A. Lange & Söhne 

What is the most powerful car you can buy? Any self-respecting enthusiast should manage a decent stab at an answer, offering up some crazily horsepowered Bugatti, Koenigsegg or Hennessey. The power question is fundamental at any level of car purchase, whether just for overtaking lorries safely, or else lighting up your rear tyres should the need arise. 

With watches the question doesn’t come up so much. There are lots of factors that influence the way people choose a watch. They may go for looks, the reputation of a particular brand, the cleverness of a movement, or maybe the rarity of the metal. Or a watch may just trigger a visceral sense of longing that defies logic. But power is unlikely to be a major priority.

The watch pictured here scores top marks on any desirability test you throw at it. A. Lange & Söhne is one of the best watchmakers in the world, and not only that but it has a nice comeback story too. Established in the German town of Glashütte in 1845, Lange was destroyed by Second World War bombs and then spent decades dormant behind the Iron Curtain. In the 1990s Walter Lange, the great-grandson of the founder, brought his family business back to life and immediately began making watches that were as beautiful as they were innovative. 

This watch is a limited edition brought out to celebrate the 10th anniversary of the Lange 31. It has a slate grey dial featuring Lange’s characteristic big date, and a white-gold case that contains an in-house movement, as all Lange watches do. And that movement is quite a thing, even by Lange’s standards. It is hand-wound and once fully charged will run for an incredible 31 days – something that demands a vast amount of power. 

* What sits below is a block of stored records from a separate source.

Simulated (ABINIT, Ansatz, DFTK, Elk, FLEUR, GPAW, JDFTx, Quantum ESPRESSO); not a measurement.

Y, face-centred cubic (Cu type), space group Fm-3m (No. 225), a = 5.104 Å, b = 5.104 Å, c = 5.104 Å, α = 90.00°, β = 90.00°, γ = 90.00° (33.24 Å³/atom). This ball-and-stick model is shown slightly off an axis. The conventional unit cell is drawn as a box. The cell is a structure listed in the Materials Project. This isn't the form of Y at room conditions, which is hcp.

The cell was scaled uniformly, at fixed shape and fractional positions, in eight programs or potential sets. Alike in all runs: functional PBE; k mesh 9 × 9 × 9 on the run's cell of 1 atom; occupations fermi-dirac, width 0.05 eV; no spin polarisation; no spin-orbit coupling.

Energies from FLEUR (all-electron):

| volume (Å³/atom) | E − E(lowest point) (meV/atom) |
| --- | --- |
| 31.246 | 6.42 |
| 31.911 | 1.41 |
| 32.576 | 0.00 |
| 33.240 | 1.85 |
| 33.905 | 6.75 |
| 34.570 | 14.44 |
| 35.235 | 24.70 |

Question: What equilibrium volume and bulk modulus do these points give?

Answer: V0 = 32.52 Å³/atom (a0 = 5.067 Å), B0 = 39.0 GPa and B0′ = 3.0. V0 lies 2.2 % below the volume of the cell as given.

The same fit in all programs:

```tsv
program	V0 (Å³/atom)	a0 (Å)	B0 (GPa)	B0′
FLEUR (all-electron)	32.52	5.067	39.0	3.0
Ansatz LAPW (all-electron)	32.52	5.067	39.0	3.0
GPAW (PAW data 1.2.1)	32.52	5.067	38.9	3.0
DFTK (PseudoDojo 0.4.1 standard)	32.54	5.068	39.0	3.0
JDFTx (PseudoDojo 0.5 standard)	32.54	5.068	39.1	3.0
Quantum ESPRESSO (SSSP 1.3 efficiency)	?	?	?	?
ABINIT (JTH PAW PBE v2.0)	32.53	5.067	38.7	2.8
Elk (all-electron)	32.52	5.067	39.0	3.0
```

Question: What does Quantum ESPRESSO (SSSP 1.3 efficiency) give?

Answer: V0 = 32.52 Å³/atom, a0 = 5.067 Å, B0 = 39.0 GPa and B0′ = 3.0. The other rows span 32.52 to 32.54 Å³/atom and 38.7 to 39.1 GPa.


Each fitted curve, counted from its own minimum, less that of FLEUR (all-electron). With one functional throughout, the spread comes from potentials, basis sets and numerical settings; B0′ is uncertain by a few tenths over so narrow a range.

To put this in context, most mechanical watches have enough power in their springs to run for two or three days. Some for a week. But a full month is an amazing feat, requiring two 185cm springs kept in check by Lange’s patented constant-force escapement, a device that makes sure all that power is distributed evenly, whether the watch has just been wound or is approaching the end of the 31 days. 

Is this the most powerful watch you can buy? There have been one or two with slightly longer power reserves, but they look like sci-fi machines rather than elegant wristwatches. The power question may not come up all the time, but if it does, the Lange 31 is right up there. In a game of horological Top Trumps, it would be hard to beat.

Baume & Mercier 

Baume & Mercier prides itself on producing high-quality Swiss watches at affordable prices. The new Clifton Club has a shock-resistant and water-resistant steel case – it is carefully designed to withstand a bit of sporting knockabout during the day, yet be elegant enough to slip under a jacket sleeve in the evening. For someone looking to invest in one ‘proper’ watch that can be worn on pretty much any occasion, this is an excellent choice.


When the first Rolex Sea-Dweller was introduced in 1967 it contained a clever little innovation that took diving watches to new depths. At that time the Rolex Submariner was rated to 660ft (200 metres). The Sea-Dweller was able to go three times deeper than that thanks to its helium escape valve. This patented device allows the dangerous gas build-up that occurs during deep dives to escape as the watch returns to the surface – it basically decompresses itself. The new 50th anniversary Sea-Dweller is depth-rated to a staggering 4000ft and for the first time comes equipped with Rolex’s signature ‘cyclops’ lens over the date.